REMEMBER THIS: The slots come to Barrie

Barrie Today
 
REMEMBER THIS: The slots come to Barrie
Super Slots

Our favourite shops seem to contain more self-serve checkouts and less cashiers lately. Some of us balk at that disruption to our usual way of doing and will stubbornly stand in line at the lone person-manned checkout while others do their own scanning and bagging at automated terminals.

I am slowly going over to the dark side and embracing the new technology. I’m not actually sure what was holding me back in the first place – fear of new electronics, sympathy for no longer needed workers or simply the change from lifelong practices?

Around one hundred years ago, there was a similar unease with a technological change in Barrie. Of course, it started elsewhere but these things always made their way to our town eventually.

The first of these slot machines was not what you might think. The Bell Telephone company introduced their ‘nickel-in-the-slot’ pay phone system to Barrie customers in 1924.

The local newspapers carried mentions of similar coin operated innovations in larger centres. New York City had widespread soda water vending machines by the mid-1920s.

Of course, New York had been an early player in the automated vendor game. Chewing gum manufacturer Thomas Adams first installed vending machines in railway platforms all over the city in 1888 to sell his Tutti-Fruiti gum and it was a huge success.

What really tainted the perception of all of these new devices was sudden introduction of one particular version of the technology.

Despite its legendary reputation as a raucous town brimming with taverns, Barrie has always been a deeply conservative community and just the mention of gambling was cause for an uproar.

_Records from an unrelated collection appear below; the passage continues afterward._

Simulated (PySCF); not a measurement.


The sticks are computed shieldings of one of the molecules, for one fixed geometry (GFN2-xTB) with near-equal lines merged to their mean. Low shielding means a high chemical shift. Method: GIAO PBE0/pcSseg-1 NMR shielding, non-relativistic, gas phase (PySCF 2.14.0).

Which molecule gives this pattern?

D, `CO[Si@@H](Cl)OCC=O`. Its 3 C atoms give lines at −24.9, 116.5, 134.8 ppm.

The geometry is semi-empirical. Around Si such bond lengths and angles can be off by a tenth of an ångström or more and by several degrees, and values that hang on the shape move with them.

They were known as mint machines, as that was the prize most commonly dispensed, but cigarettes or other small tokens might also be won. These machines were found in tobacco shops, billiard halls, hotels and corner stores all over Barrie by 1927.

These gaming machines operated in the still popular way. In December 1927, the Northern Advance described the process for those unfamiliar with the machines.

“When he pulls a lever, there is a grinding noise and three glass-enclosed strips of pictures of various fruits installed on the breast of the machine begin whirling around on the wheels on which they are mounted. The whirling stops and if a winning combinations of fruit pictures is produced, the pay-off is automatic, slugs falling out of the machine.”

The trouble began when it was learned that cash was sometimes given as a prize and that constituted illegal gambling. Police were quick in removing the devices and having their use banned but, within a year, they were back in a less flashy one-cent form and with different prizes.

By 1928, slot machine play had become extremely popular with the people of Barrie. Even without prizes, the pastime of playing pinball, hi-lo and other games for a penny was very attractive. By the early 1930s, playing the slot machines in local businesses was described as a full-on craze.

Eventually, slot machines, other than ones used strictly for the vending of stamps, chewing gum or candy, were outlawed completely in most of Canada. People had been complaining that their children

were spending all of their allowance and paper route money on these games in addition to getting an early taste of gambling.

Slot machines of the illegal cash prize variety had become very popular with another segment of society, the smash and grab brand of thieves. It wasn’t terribly difficult to snatch a slot machine from a store counter and access the money inside.

The Hanmer Brothers’ smoke shop at 45 Dunlop Street East was relieved of its slot machine on three different occasions by thieves.

Even when banned, they popped up again like mushrooms so the town of Barrie decided to tax and license them instead. In the end, it was a plea from the Protestant ministers of the town, who were concerned that the machines would be the ruination of our youth, which ended the fun run of the slot machine in Barrie.

In 1946, a new type of slot machine arrived in Barrie and quite a few citizens expressed their displeasure when these “penny pinching gadgets’ appeared in the downtown area. One local business man reminded his fellow citizens that voting carefully in the next municipal election would surely put an end to these devices. Yet the parking meters still remain.